Climate change is one of the most significant and complex risks facing society today. It is one of the risks Sun Life manages within our overall RMF.
We continue working to better understand potential climate-related risks and to improve our resilience against them. There are two major categories of climate-related risks:
- Physical risk: risks related to physical impacts of climate change, including event-driven acute physical risks, for example more severe weather events and chronic physical risks from longer-term shifts in climate patterns. Indirectly, these risks can also create additional impacts on public health (e.g., increased morbidity and mortality).
- Transition risk: risks related to the transition to a lower-carbon economy. This includes policy, legal, technology and market changes to address the need to reduce and adapt to climate change, and related reputation risk.
Our definition of climate risk includes impacts in both of these categories. These impacts can include, but are not limited to, damage to owned and operated real assets including real estate and infrastructure, reductions in the values of investments in public and private fixed income and non-fixed income assets tied to fossil fuels and carbon intensive industries, litigation risk to a company or sector in which we invest, health impacts to affected populations, and socio-economic, geopolitical and regulatory changes.

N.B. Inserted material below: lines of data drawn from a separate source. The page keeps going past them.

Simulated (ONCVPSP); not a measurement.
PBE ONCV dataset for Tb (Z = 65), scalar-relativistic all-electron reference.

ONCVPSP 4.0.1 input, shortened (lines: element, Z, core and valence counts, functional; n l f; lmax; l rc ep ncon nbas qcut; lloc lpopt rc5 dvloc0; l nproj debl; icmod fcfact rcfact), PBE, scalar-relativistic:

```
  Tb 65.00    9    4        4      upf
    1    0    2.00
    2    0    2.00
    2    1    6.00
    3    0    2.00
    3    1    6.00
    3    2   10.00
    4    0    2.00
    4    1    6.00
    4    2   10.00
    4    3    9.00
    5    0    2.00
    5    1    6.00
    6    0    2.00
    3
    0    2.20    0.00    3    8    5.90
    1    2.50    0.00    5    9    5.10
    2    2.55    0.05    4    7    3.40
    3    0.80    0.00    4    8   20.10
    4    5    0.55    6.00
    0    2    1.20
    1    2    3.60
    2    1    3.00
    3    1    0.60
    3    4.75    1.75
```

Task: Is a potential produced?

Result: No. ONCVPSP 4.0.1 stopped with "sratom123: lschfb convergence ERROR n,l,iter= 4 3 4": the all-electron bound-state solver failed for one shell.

Our approach to addressing climate change risk also involves strengthening our ability to evaluate and report on related impacts. We provide climate disclosures guided by the recommendations of the Task Force on Climate-related Financial Disclosures (TCFD). These disclosures help investors and other stakeholders assess how Sun Life is tackling potential climate-related impacts on our business. We also conduct an assessment of climate change risk as part of our broader assessment of the risks associated with operating in various markets.